Beefy Boxes and Bandwidth Generously Provided by pair Networks
XP is just a number
 
PerlMonks  

reading file

by saranperl (Initiate)
on Aug 04, 2009 at 06:59 UTC ( #785661=perlquestion: print w/ replies, xml ) Need Help??
saranperl has asked for the wisdom of the Perl Monks concerning the following question:

I have a file which is 1 GB. It contain email ids. I want to avoid the duplication of email in that file? i tried by "open file ">file name" while(file){}" but it take too much time. Please guide me how to process fast? my ram size is 2 GB

Comment on reading file
Re: reading file
by vinoth.ree (Parson) on Aug 04, 2009 at 07:03 UTC

    What is your RAM size?

      2 GB

        Whenever you update your post please update us. You update your post right ?

Re: reading file
by moritz (Cardinal) on Aug 04, 2009 at 07:31 UTC
    i tried by "open file ">file name" while(file){}" but it take too much time

    That's understandable, while (file) { ... } is an infinite loop that doesn't read anything. I suggest using  while (<file>) { ... } instead.

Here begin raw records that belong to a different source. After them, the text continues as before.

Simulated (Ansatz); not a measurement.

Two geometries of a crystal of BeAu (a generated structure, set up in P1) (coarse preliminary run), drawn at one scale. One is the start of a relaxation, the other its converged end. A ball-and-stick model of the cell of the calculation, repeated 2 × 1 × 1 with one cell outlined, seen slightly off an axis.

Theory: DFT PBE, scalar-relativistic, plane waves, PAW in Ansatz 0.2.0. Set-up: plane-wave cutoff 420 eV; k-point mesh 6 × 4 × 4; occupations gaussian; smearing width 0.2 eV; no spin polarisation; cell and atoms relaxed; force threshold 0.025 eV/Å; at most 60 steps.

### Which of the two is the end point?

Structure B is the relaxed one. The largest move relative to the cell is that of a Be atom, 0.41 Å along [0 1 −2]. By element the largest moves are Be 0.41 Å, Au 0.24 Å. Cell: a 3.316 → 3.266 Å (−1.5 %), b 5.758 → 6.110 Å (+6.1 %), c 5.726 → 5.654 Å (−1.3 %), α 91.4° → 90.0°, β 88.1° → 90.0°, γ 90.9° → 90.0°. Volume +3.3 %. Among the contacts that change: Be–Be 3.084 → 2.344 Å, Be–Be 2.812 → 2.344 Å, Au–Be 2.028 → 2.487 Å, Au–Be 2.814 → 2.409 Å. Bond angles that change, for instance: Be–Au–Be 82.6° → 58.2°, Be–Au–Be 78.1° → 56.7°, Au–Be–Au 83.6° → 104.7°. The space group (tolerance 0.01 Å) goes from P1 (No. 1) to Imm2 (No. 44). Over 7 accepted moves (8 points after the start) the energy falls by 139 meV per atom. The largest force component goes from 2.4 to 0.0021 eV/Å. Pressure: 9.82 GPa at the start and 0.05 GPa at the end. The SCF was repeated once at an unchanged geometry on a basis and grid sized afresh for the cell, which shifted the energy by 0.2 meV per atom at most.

      ok..ok.. i missed <> ok.. eventhough i read like this. i will get much time.
Re: reading file
by vinoth.ree (Parson) on Aug 04, 2009 at 07:34 UTC
Re: reading file
by dsheroh (Parson) on Aug 04, 2009 at 09:07 UTC
    If you profile your program you will probably find (after removing the infinite loop that moritz pointed out) that it's spending most of its time waiting for data to be read from or written to the hard drive. File I/O takes a certain amount of time (and is relatively slow) and there's not really anything you can do about it in Perl. In some cases, operating system-level tuning may be able to help with it some, but even that rarely does much, since this is primarily a hardware limitation.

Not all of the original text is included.